Despite celebrations gearing up for the legal recognition of equal marriage in the US state of Minnesota, some are commiserating  as an anti-equal marriage campaign group have described it as a “sad day” for the state.

Minnesota for Marriage (MM), an organisation adamantly opposed to equal marriage, released a statement as yesterday the state of Minnesota’s Senate, voted 37-30 in favour of a bill to legalise same-sex marriage. 

Governor Mark Dayton will sign the bill into law on Tuesday at 17:00 local time, and same-sex weddings will begin to take place from 1 August.

The statement from MM started by saying the bill “tramples religious liberty rights of thousands of Minnesotans”.

“Today is an historic and sad day for the state of Minnesota. As a result of years of campaigning by gay ‘marriage’ activists awaiting a time when DFL leadership in the Minnesota legislature and governorship would be ready to champion their cause (contrary to the will of Minnesotans), the Minnesota Senate joined the Minnesota House of Representatives in passing the same-sex ‘marriage’ bill. This bill not only upends our most foundational institution of marriage, redefining it as genderless and declaring mothers and fathers as ‘neutral’ in Minnesota—it also fails to protect the most basic religious liberty rights of those who believe based on their faith that marriage can only be the union of one man and one woman.”

The statement went on to claim that religious liberty is at threat, and that religious people in the state will be called “bigots” and “criminals”, under the new law, despite the fact that it specifically notes that no religious organisation would be made to conduct same-sex weddings against its will.

“Now we are being told that redefining marriage poses no threat to religious liberty—that ‘everything will be ok’—and again, we argue that this is false. Over one million Minnesotans will be forced to either affirm what they believe to be false or subject themselves to prosecution and insult as ‘bigots’ and ‘criminals’ under our law with the passage of this bill.
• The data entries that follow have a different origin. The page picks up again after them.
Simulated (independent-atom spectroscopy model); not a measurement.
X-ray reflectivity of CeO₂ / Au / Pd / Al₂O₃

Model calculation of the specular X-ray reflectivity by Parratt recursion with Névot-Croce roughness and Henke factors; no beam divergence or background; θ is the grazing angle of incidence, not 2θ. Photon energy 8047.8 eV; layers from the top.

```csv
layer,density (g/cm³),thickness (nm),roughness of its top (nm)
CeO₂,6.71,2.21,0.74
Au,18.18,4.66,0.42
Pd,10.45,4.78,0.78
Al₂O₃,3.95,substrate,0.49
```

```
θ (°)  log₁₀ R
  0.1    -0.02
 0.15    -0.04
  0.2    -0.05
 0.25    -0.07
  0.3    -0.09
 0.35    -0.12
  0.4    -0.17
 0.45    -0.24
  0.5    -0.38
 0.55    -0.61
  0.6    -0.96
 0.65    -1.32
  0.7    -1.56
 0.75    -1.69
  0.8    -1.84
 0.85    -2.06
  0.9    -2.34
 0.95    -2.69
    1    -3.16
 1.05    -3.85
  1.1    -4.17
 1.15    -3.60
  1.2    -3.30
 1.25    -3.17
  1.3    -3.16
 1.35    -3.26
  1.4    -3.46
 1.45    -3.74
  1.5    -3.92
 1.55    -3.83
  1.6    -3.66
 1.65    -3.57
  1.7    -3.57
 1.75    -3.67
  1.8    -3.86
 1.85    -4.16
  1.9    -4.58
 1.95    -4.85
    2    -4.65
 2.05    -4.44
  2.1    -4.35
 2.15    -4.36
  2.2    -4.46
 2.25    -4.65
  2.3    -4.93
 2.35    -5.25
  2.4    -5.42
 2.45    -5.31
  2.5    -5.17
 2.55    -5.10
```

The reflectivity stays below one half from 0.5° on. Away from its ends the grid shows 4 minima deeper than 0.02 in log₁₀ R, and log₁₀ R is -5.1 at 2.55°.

“Minnesota will be discovering the unintended consequences and sentencing more and more people of faith to prosecution under our laws for years to come as a result of this decision made by a few today.”

Those opposed to the measure said during the debate in the Senate, leading up to the bill, attempted to use the argument that religious freedom was not protected said that it would be “unbearable” for religious organisations having to make a choice, said Senator Paul Gazelka.

Responding to Mr Gazelka, fellow Republican Senator Branden Petersen said he had mis-quoted information, and that the bill, and law as it stood before it was passed, protected religious organisations.

Other members of the US Senate suggested that the religious freedom amendment would allow businesses and organisations to discriminated based on race, as well as sexual orientation.

Ron Latz, asked “aren’t we passed that [kind of discrimination], as a society?”, referring to the amendment, which was defeated before the vote.

On 6 November 2012, voters in Minnesota voted ‘no’ on Amendment 1, a constitutional amendment that would have defined marriage as being a union solely between a man and a woman.